As a growing number of Catholic schools close their doors, Germantown’s DePaul Catholic School, located at 44 W. Logan St., is working toward becoming an Independent Mission School (IMS) by the end of the school year.
Once they become an IMS, DePaul, which has been a part of the Archdiocese of Philadelphia since 1966, will no longer be run directly by the Archdiocese, although they will still be affiliated.
“I do believe this will help us as a whole,” said Sister Cheryl Ann Hillig, principal of DePaul.
She said that in the Archdiocesan model, the pastor of the church oversees the school and makes the final decisions.
Within the IMS model, however, the principal will work with their IMS council to make educational decisions, manage fundraising efforts and strategize marketing initiatives.

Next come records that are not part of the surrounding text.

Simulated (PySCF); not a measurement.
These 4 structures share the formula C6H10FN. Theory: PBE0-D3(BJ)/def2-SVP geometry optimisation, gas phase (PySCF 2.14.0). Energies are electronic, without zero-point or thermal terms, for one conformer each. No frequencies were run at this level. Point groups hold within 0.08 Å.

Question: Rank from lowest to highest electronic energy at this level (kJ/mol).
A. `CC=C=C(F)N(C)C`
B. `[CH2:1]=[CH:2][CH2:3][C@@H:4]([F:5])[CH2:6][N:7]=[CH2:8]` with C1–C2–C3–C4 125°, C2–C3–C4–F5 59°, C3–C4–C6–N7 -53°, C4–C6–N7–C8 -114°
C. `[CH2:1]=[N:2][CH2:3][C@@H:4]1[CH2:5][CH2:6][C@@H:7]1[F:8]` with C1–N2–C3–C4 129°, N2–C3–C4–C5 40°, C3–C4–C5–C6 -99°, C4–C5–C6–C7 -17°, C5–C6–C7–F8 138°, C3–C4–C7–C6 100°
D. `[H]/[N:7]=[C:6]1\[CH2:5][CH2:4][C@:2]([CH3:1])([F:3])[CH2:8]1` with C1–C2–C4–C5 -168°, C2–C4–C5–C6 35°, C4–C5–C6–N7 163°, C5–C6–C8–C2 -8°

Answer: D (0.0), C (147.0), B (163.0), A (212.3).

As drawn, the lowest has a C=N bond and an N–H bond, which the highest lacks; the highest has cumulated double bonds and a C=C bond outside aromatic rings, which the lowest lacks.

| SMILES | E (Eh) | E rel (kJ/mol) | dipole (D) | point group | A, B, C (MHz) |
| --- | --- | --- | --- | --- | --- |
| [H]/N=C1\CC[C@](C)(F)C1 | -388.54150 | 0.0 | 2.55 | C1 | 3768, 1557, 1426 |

“We’ll be responsible to our funders to produce results,” explained Hillig.
Steve Janczewski, vice president of DePaul, said that becoming a “mission school” is essential to sustaining DePaul for the future.
“It’s going to be a focused group that will support us and find us better funding,” said Janczewski. “It’s really going to create a network of inner-city schools.”
The long road to sustainability
Janczewski explained that tuition is “not enough” to sustain the school. As of this year, DePaul’s tuition is $5,600 a year, although the school gives $2,275 to each student as part of a “standard scholarship.”
“Each year, we have to find a way to raise half of our budget, and we’ve already been a merged school,” said Janczewski, recalling the 1986 merger of St. Francis of Assisi, St. Vincent de Paul and St. Madeline Sophie students into DePaul (which was then called St. Martin de Porres Interparochial School).
He explained that the merger enabled the school population to grow to 500, but that by 2003, enrollment dwindled drastically to 181.
“This year, we have 315 students,” said Janczewski, noting that about 80 percent of the school is non-Catholic. “We are faith-based, but not necessarily Catholic. We look to be a beacon in Germantown in spite of neighborhood challenges.”
‘The DePaul Promise’
To keep the school afloat last year, DePaul launched a 501(c)3 called “The DePaul Promise” which raises money for student scholarships and enabled the school to “operate financially independent from the Archdiocese.”
The “mission school” idea came on the heels of that fundraiser, and has given the school a new hope for sustainability, even as neighboring parishes St. Francis of Assisi, St. Vincent de Paul and Immaculate Conception merged this July.
“We were not affected by the parish merger,” said Janczewski, who noted that the merger speaks to the need to “keep being creative” to stay open.
“Mission schools” are a component of a major overhaul in the Archdiocese, which recently announced that an agreement had been reached to “create an independently managed Catholic school system” with their partner, the Faith and the Future Foundation (FFF).
In addition to preliminary monitoring of about eight soon-to-be mission schools like DePaul, the FFF will begin “strategic and operational management” of 17 Archdiocesan high schools and four Archdiocesan special-education schools as of September. The effort includes fundraising, enrollment management and marketing.
Although “mission schools” are still in their preliminary stages, Hillig is enthusiastic for the takeover to begin.
“We should be an official mission school by the end of the school year,” said Hillig.